The project is known as the Vietnam low emission energy programme II (V-LEEP2). USAID will work with Vietnam’s ministry of industry and trade (MOIT) to increase clean energy deployment by mobilising private sector investment and providing project design support for developers and technical assistance for lenders.

USAID will help to design, finance, build and operate the resulting clean energy generation projects, with the goal of supporting up to 2GW of renewable energy between 2020 and 2025.

The scheme follows the V-LEEP I which ran from 2015 to 2020. Under V-LEEP I, USAID worked with the MOIT on Vietnam’s Power Development Master Plan VIII (PDPVIII) and the design of the Direct Power Purchase Agreement (DPPA) pilot programme, which will allow businesses in Vietnam to purchase electricity directly from private firms producing renewable energy. Working with the private sector, V-LEEP I encouraged investment of more than $311 million to build 300 megawatts of wind and solar projects.

Renewables expert John Yeap of Pinsent Masons said: “With the progress of the DPPA programme, Vietnam is moving ahead of some of its neighbours in enabling commercial electricity users with corporate emissions reduction targets to achieve their net zero ambitions. Much will depend on the financebility of the projects, with generators taking offtaker credit risk. Issues around operational risks such as the risk of curtailment or grid issues will also have to be addressed.”

“Nevertheless, the move towards direct bilateral negotiations for offtake arrangements in single buyer markets seems likely to continue as these markets continue to explore ways to enable offtakers direct access to electricity from renewable energy sources,” he said.

In May, MOIT has submitted the final draft of PDPVIII to Vietnam’s prime minister Pham Minh Chinh for approval. The latest revision proposes increasing electricity capacity to 146 gigawatts (GW) by 2030 and includes the use of diversified sources of power from renewable energy to other fuel sources such as hydrogen and ammonia.

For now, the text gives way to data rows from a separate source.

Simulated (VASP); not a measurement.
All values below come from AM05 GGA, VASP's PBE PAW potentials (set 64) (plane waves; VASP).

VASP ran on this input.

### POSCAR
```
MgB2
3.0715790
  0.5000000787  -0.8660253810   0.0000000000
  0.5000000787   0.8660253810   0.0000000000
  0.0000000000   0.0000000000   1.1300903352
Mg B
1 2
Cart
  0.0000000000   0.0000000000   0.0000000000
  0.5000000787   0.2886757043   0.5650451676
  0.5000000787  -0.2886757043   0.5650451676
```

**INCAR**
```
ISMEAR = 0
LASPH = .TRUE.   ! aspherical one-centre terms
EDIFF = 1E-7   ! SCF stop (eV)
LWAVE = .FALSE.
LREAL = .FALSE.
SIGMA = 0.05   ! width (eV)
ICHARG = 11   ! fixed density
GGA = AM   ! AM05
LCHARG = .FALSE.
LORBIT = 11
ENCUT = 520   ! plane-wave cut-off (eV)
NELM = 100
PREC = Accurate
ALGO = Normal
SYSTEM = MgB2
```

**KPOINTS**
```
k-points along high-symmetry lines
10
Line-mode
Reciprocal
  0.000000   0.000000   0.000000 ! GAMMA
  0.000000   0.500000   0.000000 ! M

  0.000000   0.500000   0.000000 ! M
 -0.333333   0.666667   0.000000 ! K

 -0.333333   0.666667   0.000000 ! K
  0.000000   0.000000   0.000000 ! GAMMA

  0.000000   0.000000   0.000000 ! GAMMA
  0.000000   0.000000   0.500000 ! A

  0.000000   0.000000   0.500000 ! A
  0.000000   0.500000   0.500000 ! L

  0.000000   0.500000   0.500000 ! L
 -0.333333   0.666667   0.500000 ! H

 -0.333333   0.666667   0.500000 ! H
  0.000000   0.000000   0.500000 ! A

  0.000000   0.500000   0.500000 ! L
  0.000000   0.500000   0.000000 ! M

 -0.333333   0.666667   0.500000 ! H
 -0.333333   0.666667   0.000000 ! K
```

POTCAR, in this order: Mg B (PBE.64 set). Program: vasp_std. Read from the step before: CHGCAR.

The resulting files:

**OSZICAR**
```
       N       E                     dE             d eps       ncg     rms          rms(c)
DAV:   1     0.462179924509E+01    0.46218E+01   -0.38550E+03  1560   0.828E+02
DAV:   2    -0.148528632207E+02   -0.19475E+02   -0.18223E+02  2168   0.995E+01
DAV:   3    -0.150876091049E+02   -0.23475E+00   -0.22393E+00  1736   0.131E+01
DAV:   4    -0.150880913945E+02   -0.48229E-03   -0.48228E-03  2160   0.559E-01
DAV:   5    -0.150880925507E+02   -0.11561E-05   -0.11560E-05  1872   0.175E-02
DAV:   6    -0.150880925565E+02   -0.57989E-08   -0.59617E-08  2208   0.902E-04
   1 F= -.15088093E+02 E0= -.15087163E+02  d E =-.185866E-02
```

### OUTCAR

Meanwhile, the ministry released a draft policy on the DPPA scheme which includes the launch of a competitive wholesale electricity market with 1GW capacity. The trial run targets solar and wind power plants which are operationally ready but which missed their scheduled commercial operation dates to apply for the FIT regime. The power plants should have at least 30MW capacity and connect to the grid. Power plants which have not yet started operations but which are included in the power development plans may also join the pilot programme. These projects will require identified investors, approved by state agencies.

During the pilot operation phase, selected power producers will directly negotiate and sign bilateral contracts with power consumers including contractual output, contract price, and reference price.